Friday, August 31, 2018

Happy Birthday, James Coburn


This is James Coburn, pictured with my husband as a boy.

This photo would have been after Jim had become successful as a co-star in films like Charade (1963) and The Americanization of Emily (1964). It looks like it might have been from around the time of the shoot of A High Wind in Jamaica (1965), in which Jim sported a beard and mustache.
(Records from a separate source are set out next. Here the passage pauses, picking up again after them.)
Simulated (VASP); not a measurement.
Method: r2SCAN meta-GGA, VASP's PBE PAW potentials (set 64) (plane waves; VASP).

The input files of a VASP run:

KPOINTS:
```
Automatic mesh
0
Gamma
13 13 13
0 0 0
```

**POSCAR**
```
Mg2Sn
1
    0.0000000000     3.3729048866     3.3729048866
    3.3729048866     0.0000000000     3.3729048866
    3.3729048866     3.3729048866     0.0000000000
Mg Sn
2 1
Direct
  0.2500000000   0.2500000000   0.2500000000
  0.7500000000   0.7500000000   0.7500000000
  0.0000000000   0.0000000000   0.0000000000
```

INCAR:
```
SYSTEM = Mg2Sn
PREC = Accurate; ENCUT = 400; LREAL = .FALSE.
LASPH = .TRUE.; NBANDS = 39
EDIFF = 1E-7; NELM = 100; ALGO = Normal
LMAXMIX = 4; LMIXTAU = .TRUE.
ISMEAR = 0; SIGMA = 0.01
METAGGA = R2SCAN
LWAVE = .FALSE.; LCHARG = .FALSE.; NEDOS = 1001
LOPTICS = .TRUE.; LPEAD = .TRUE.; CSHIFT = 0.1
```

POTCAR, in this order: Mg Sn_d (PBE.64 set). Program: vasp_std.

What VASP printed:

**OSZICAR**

Here is a brief excerpt from the forthcoming biography:


The Coburn family had recently returned from what must have felt like a vacation, shooting A High Wind in Jamaica (1965) on location in Jamaica for two months, with a month in London for the interiors. Coburn had been to London for tests and rehearsals, then flew into Kingston on June 25 to be joined by Beverly and the kids about a week later. They then spent July and August of 1964 enjoying the tropical climate while he portrayed Zac, the cranky, wily second in command to Anthony Quinn’s Captain Chavez.
At the time, the shooting location, Rio Bueno, and the nearby beach villages had only recently been discovered by tourists. The area could certainly be described as an unspoiled tropical paradise—lush greenery, turquoise waters, pristine white beaches, and a nearly uninterrupted skyline in every direction. Most of the structures dated from Colonial times. It was perfect for shooting a Victorian-era period film.
The movie was based on a 1929 book, The Innocent Voyage by Richard Hughes, about a colonist’s wild young children who, on their way to school in England, accidentally stow away on a pirate ship. It is often compared as a kind of bookend to William Golding’s 1954 The Lord of the Flies. Both deal with themes of children as naturally savage beings who need the firm control and direction of adults to become or remain civilized. According to a 1986 documentary produced by Scottish Television about the director, Alexander Mackendrick was enthralled by the book, considering the “dark” novel a work of genius.128 Some years earlier he declared that he “desperately wanted to make this movie.” After finishing the picture, he was less enthusiastic about the result, having learned a valuable lesson: “Second-rate books, you can make films of, but true masterpieces never should be transferred to the screen.” The story had been considerably lightened and sanitized in an attempt to skew it toward a family film.
Coburn was interviewed for the same documentary about his experience working with Mackendrick. “It was wonderful to watch him. He was producing the thing, helped build the sets, moving. He was doing more than anybody could ask because he wanted this thing to be really good. And he was very responsible to it. He’d dreamed about it, he told me, for twenty years.”
He went on to speak admiringly of Mackendrick’s ability with the child actors. The director had often worked with children and “learned more about working with adult actors from working with children.” He maintained an amazing level of patience. “He was superb with them. He never raised his voice to them. He would turn around, after this little girl who kept looking the same all the time, and [make a face then turn back smiling]. ‘Yes, darling. Just right.’ He would go after her and just… He knew how to do that. I don’t know how to do that. I would lose my patience with the children. But he wouldn’t lose his patience with anybody.”
Working with Mackendrick reinforced Coburn’s profound commitment to his art form. “I think he taught me the value of film, of the honor of making film, of dealing with the magical instrument, the realization of certain visions, the solidifying of dreams—that responsibility… Ah… I don’t think there’s anything anybody can do that’s more important than make films.”
A little hyperbole, perhaps. At the time of the documentary, 1986, Coburn seemed completely sincere in his beliefs about the cultural value of movies as a force for social change. It was an idea that had long percolated around in his thinking, and one that Beverly shared. She had written about it back in 1963—“Movies are the greatest propaganda we have, also the greatest setters of style and attitude, and I feel we should use the responsibility positively.”129 Back then, as a couple they were discussing ideas that would shortly influence the next stage of his career. But in the meantime, A High Wind in Jamaica was an opportunity for him to really show his charisma on screen.


128 “Mackendrick: The Man Who Walked Away 1/6,” YouTube video, 9:58, from a 1986 Scottish Television documentary, posted by robinofgray, June 3, 2010, https://www.youtube.com/watch?v=qfeLZYVIGsY.
129 Beverly Coburn to James Logan, January 17, 1963, private papers.